Quite. Eckhart is so often the go-to mystic for many because:
a) he was condemned by the Church which is always good news;
b) his language is more metaphysical than theological so it can be read from many different confessional perspectives;
c) people are not usually
au fait with where Eckhart stands in the Christian Mystical tradition generally, and Dominican spirituality specifically.
a) The accusations against Eckhart's teachings were examined in 1325 by a papal official, Nicholas of Strasburg, and declared “orthodox.”
A year later Eckhart was again accused of heresy. He wrote his 'Defence' to show his teachings were rooted in Scripture and the Fathers, notably Augustine. Scholars generally agree the accusations stem from a rivalry between the Dominican and the Franciscan orders. His accusers were Franciscans, and so were his interrogators.
The theological grounds of the dispute between the Franciscans and the Dominicans was one of the priority of the will over the intellect (Franciscan) or intellect over the will (Dominican). Eckhart, of course, was totally Dominican, and his preachings all spoke of the 'transcendent intellect' – this is
not the intellect as we read it today, the measure of mental dexterity and capacity, but rather for the medievals, the intellect signified the transcendent, inspiration, intuition and revelation.
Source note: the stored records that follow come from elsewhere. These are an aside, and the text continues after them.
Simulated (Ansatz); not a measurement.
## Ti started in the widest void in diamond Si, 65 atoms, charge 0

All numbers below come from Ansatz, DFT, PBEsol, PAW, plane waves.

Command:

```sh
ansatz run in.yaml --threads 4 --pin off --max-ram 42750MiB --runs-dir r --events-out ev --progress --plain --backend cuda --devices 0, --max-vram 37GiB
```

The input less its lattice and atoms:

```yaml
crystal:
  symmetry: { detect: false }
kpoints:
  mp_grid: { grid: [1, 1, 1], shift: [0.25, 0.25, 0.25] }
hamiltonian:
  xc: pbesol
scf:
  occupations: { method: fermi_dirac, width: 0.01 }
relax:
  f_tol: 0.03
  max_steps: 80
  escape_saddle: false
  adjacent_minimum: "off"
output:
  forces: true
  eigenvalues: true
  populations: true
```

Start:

The verdict went against him, so Eckhart appealed to Pope John XXII. Eckhart died while the issue was under review and the next year, Pope John XXII, at the behest of his political allies, condemned Eckhart, identifying 17 points of his teaching as heretically unorthodox and 11 as “evil-sounding, rash and suspect of heresy.” The papal bull of condemnation intended to taint his good name and stamp out his writings. It failed.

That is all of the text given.